Defining a new metric d' wrt to a metric d such that d' is bounded and d and d' induce the same topology This question was asked in my real analysis exam and I have a trouble proving it .

Let $(X,d)$ be a metric space . Then prove that there exists a metric $d'$ on $X$ such that $d$ and $d'$ define the same topology .

I chose the metric $d'=\min\{1,d(x,y)\}$ and proved $B_d(x,r)\subseteq B_{d'}(x,r)$ but in converse case if $ y \in B_{d'}(x,r) $ and $\min\{d(x,y),1\} = 1$ then I am not able to prove $B_{d'}(x,r)\subseteq B_{d}(x,r)$ as $d(x,y)$ could be greater than $d'(x,y)$ .
The case when $\min \{1,d(x,y) \}= d'(x,y)$ has been solved .
Kindly tell how should I approach that case .
Thanks!!
 A: Your choice for the metric $d'$ is already a very good idea!
But you do not actually need to show that $B_{d'}(x,r)\subseteq B_{d}(x,r)$ holds.
If we say that $d$ and $d'$ define the same topology,
we do not mean that they have the same
balls with radius $r$, it just means that they define the same open sets.
Suppose a set $A\subseteq X$ is open with respect to $d'$.
Then, for every $x$ there exists an $r>0$ such that $B_{d'}(x,r)\subseteq A$.
Since you already showed that $B_d(x,r)\subseteq B_{d'}(x,r)$, this implies
$B_d(x,r)\subseteq A$, and therefore $A$ is open with respect to $d$.
Converseley, suppose a set $B\subseteq X$ is open with respect to $d$.
Then, for every $x$ there exists an $r>0$ such that $B_{d}(x,r)\subseteq B$.
But to show that $B$ is open with respect to $d'$, it suffices to find
an $r'>0$ (that can differ from $r$) such that
$B_{d'}(x,r)\subseteq B$.
Therefore, it should suffice to show that for each $r>0$ there exists an $r'>0$
such that $B_{d'}(x,r')\subseteq B_{d}(x,r)$ holds.

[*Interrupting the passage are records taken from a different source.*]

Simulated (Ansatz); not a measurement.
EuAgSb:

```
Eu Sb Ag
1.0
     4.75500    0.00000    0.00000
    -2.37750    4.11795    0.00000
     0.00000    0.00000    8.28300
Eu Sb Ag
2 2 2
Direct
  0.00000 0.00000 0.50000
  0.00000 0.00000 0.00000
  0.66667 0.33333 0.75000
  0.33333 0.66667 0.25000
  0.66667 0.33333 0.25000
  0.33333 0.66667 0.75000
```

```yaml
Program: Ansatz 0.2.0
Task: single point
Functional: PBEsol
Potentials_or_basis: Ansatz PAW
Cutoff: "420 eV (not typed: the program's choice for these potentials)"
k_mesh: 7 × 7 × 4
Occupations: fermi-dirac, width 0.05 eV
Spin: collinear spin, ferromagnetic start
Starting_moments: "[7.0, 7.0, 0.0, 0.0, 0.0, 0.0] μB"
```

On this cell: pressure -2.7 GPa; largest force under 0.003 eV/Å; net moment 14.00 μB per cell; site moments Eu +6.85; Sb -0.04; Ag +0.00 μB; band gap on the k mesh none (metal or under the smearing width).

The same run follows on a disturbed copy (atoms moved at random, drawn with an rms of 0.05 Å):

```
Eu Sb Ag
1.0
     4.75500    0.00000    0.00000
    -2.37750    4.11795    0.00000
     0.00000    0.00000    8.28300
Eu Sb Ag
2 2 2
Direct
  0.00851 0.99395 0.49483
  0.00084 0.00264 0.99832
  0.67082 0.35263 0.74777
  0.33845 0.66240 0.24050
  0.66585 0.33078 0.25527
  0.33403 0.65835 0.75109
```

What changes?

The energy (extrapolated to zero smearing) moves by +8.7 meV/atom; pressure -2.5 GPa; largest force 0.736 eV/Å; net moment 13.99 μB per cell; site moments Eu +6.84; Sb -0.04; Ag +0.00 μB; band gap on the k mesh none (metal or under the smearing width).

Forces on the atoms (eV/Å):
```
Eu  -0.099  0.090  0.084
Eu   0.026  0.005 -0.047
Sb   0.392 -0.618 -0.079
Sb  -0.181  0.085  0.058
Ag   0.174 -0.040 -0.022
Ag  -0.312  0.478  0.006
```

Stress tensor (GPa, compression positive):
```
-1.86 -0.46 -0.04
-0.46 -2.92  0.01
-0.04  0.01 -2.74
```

This can be done by choosing $r':=\min(\frac12,r)$.
Then for $y\in B_{d'}(x,r')$ we have
$d'(x,y)\leq r'\leq \frac12$, and therefore $d'(x,y)= d(x,y)$
by your definition.
Since we also have $r'\leq r$, it follows
that $y\in B_{d}(x,r)$.
A: Hint:  Define $d':=\dfrac d{1+d}$.
It is well-known that this is a bounded metric which induces the same topology as $d$.
Symmetry and positive definiteness are obvious.  The triangle inequality is a little less obvious, but not too difficult. Use that $t\mapsto \dfrac t{1+t}$ is monotone.   Thus $d'$ is a metric.
It turns out they induce the same topology;  that is, the identity function between $(X,d)$ and $(X,d')$ is a homeomorphism.